Holst, Gustav: Twelve Humbert Wolfe Songs
Introduction by Imogen Holst.
Betelgeuse (D – F)
Dream City (D – E flat)
Envoi (C – G)
Floral bandit (C – A flat)
In the street of lost time (E – G)
Journey’s end (C – G flat)
Little music (D – F)
Now in these fairylands (D – F)
Persephone (D – G flat)
Rhyme (D – G)
Things lovelier (D – G)
Thought (C sharp – F sharp)
Holst wrote the Twelve Songs in 1929, after an unusually long holiday of three months in the winter sunshine of southern Italy. Before the holiday Gustav had been weary and depressed, but he came back to England feeling relaxed, and almost immediately he began to work on the Humbert Wolfe poems. The relaxation can be heard in the music.
The Twelve Songs were first sung by Dorothy Silk, who was Holst’s ideal of what a soprano soloist should be. She sang them at a private performance in Paris on 9th November 1929, at the house of Louise Dyer, the founder of Editions de L’Oiseau Lyre, and three months later, on 5th February 1930, she gave the first public performance at the Wigmore Hall.

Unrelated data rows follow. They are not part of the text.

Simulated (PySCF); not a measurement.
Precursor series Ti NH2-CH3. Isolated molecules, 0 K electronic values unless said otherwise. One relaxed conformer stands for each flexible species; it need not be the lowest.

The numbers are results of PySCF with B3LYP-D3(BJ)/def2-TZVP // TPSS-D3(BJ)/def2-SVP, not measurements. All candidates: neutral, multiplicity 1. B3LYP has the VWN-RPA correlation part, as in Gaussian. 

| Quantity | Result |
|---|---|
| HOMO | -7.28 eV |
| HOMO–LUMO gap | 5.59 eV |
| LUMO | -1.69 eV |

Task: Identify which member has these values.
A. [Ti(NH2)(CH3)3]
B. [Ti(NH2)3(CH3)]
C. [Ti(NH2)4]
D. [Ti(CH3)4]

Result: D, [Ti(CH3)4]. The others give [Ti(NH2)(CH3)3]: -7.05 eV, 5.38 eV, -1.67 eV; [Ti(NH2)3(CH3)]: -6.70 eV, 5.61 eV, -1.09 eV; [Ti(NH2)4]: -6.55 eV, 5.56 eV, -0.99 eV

The Twelve Songs were never intended to be a song-cycle. At the Paris performance in 1929 they were gathered together under the title The Dream City, but Holst discarded this idea and left the order of the songs to the choice of the performers. In this edition, the order is that of a recording made in the Maltings, Snape, by Peter Pears and Benjamin Britten.